For a mountain hike with superb scenery, wildlife viewing opportunities, and few other people, Deseret Peak in Utah’s Stansbury Mountains is tough to beat. Deseret Peak’s list of superlatives make it irresistible to serious peakbaggers, but this area sees a fraction of the traffic that the Wasatch Range does. The highest point in Tooele County and the highest point in the Stansbury Mountains, Deseret Peak is also in the small group of Utah mountains with over 5,000 feet of prominence. Being so much higher than the surrounding terrain, the summit offers views over 100 miles in all directions and is one of the best vantage points overlooking the Great Salt Lake, the West Desert, and the Bonneville Salt Flats.
As if that weren’t enough, trails on either side of the mountain allow you to hike to the summit and back to your car without retracting your steps (except for a short stretch near the trailhead). The trail starts from the Loop Campground parking area and takes you through a dense forest of aspen and Douglas fir. After a stream crossing you’ll reach a fork at about three-quarters of a mile from the trailhead. To hike the loop clockwise, stay left, following the sign for Deseret Peak. You’ll return to this point from Pockets Fork after reaching the summit. The trail continues up into Mill Fork, a bowl-shaped glacial valley with a steep headwall at the upper end. After a series of switchbacks the trail tops out at a saddle where a four-way junction appears. As the sign indicates, take the trail to the right to continue to Deseret Peak. The open alpine terrain above is home to many wildflowers in the late spring and summer.
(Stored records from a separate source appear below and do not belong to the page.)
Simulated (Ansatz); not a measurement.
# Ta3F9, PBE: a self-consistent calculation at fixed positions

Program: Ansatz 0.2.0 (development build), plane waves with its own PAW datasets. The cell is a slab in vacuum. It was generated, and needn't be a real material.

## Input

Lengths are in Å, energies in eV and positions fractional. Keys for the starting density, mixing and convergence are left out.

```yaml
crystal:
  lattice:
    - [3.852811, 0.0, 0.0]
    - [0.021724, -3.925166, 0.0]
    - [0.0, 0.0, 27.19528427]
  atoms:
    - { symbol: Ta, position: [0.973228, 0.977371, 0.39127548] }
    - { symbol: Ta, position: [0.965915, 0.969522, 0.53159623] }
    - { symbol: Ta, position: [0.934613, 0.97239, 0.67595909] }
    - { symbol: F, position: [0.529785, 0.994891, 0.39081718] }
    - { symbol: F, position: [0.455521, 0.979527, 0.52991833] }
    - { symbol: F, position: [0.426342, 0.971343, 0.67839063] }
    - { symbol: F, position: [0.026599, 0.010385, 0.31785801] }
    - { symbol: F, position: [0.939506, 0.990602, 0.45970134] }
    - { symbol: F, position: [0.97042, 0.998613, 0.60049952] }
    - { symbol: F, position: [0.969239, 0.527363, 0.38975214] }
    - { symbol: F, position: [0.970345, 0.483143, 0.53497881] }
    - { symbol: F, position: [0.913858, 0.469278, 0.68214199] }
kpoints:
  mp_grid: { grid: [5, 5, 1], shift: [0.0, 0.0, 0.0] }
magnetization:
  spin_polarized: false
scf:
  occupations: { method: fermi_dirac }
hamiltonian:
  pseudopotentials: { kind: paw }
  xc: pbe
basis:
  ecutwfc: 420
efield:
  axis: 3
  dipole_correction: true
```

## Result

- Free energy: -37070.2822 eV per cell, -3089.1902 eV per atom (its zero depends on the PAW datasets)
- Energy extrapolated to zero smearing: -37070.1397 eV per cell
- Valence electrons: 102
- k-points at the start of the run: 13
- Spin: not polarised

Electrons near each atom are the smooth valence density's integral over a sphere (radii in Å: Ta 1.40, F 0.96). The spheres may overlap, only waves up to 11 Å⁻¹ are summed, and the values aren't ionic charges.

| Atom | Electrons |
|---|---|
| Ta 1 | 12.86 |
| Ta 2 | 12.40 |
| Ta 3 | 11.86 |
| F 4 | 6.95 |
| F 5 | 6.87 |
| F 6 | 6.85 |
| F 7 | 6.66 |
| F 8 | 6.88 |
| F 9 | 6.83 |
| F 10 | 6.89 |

The trail skirts several false summits on the way to the true summit, about a mile from the intersection. At the summit, a rock shelter provides a bit of a wind break, and views in all directions are unobstructed, from Pilot Peak in Nevada (more than 60 miles to the northwest) to Mount Nebo to the southeast. To finish the loop, follow the trail descending the north ridge from the summit. The trail leads down the ridge in a series of switchbacks, then descends Pockets Fork, the drainage just north of Deseret Peak. This area has abundant mule deer and elk, and you may see hunters in the fall. The next trail junction will take you back to the Loop Campground (right), or left to South Willow Lake. A magnificent viewpoint sits about 50 yards from the junction.
The usual time to hike Deseret Peak is spring through fall, as the long gravel road leading to the trailhead is closed in winter. Winter ascents will require skis or snowshoes as well as a longer approach and attention to avalanche conditions.